Regression Modeling Strategies: Binary Logistic Regression
This is the tenth of several connected topics organized around chapters in Regression Modeling Strategies. The purposes of these topics are to introduce key concepts in the chapter and to provide a place for questions, answers, and discussion around the chapter’s topics.
Additional links
RMS10
@f2harrell I’m looking for a single “holy grail” performance metric that can be used to compare binary, ordinal, and regression models. Here’s a hopefully realistic scenario that might explain my crazy quest.
In your class, I asked a question about how to properly model financial stock prices. Very often, financial analysts convert the data into a binary “up” or “down” and then try to predict based on various input factors if the stock price goes up or down. You corrected my perspective by explaining that rather than committing the cardinal sin of dichotomizing the continuous stock price data, we should use T1 prices as an input feature (along with any other features of interest) to predict T2 prices. That way, all the the information in the prices is preserved.
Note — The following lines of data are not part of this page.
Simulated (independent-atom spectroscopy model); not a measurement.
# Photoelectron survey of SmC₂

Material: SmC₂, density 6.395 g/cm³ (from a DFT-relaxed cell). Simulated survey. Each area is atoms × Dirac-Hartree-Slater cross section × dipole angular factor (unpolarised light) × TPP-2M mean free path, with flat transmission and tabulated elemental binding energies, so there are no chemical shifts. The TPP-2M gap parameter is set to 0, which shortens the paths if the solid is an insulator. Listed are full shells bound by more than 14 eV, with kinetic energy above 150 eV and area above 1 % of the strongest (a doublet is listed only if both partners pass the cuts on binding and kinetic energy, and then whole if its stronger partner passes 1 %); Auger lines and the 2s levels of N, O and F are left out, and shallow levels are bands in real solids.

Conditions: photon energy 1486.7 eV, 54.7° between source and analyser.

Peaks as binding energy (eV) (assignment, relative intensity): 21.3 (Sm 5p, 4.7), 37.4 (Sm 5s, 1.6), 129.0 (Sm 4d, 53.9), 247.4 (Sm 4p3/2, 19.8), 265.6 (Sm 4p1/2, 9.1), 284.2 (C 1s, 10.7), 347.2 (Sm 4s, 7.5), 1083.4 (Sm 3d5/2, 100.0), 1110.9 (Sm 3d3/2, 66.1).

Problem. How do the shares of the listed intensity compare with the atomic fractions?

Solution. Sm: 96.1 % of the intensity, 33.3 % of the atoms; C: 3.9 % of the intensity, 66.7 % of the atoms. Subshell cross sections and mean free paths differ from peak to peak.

So, I want to test if this is truly a superior way to analyze the data. Concretely, I have in mind to reanalyze an article that dichotomized the data and then hopefully show that predicting prices is superior. To do this, I would like to compare three models:
- Binary: T2_binary_up_or_down ~ T1_X
- Ordinal: T2_bigRise_smallRise_approxZero_smallDrop_bigDrop ~ T1_X
- Continuous: T2_price ~ T1_X + T1_price
Essentially, the three models are the same in using the vector of T1_X as input features; the only difference is the amount of information contained in the price (which is stripped of information in the binary and ordinal models). They would all involve the number of rows of data and exactly the same missingness structures.
For a valid comparison, I would like a single performance measure that can evaluate all three models on the same scale. Does such a single measure exist?
I seem to remember that you recommended the following highlighted R^2 formula:
Is this (or something else) appropriate for my scenario?
I’ve been looking at the Hmisc::R2Measures
function, but I can’t seem to figure out how it works; in particular, I don’t understand how to supply the lr
argument, especially for continuous models. If something here does the job, could you please help guide me?
At one point I thought that Somers’ D_{xy} rank correlation between predicted and observed was the way to go (simple translation of AUROC for binary Y). But when computed for binary Y it’s bigger than for multi-level Y because predicting a binary outcome is so much easier. Similarly the R^{2}_\text{adj} as you specified is going to make it too easy on coarser Y because it uses the effective sample size instead of the sample size. So for your purpose I would use the traditional R^2 from econometrics (Maddala-McGee etc.) with the actual sample size n used. This will be equivalent to just using the LR \chi^2 statistic for each model. More sensitive models will have larger LR.
Another approach is to consider an effect that is subtle (e.g., some weak but interesting predictor variable, choosing it based only on subject matter knowledge) and show that patterns can be discerned with continuous Y but not with very coarse Y.
I’ll have to get to the R2Measures
question later.
Thanks for your response. What exactly do you mean by “the traditional R^2 from econometrics (Maddala-McGee etc.) with the actual sample size n used”? Is there a precise formula for that? Even better, is there an R function for that? Does this work for continuous, ordinal, and binary variables, or is it just for continuous, and then it is equivalent to chi-square for binary?
It’s described in the r2.html page. It’s equal to the last one I listed (my favorite) but reverting back to the apparent sample size.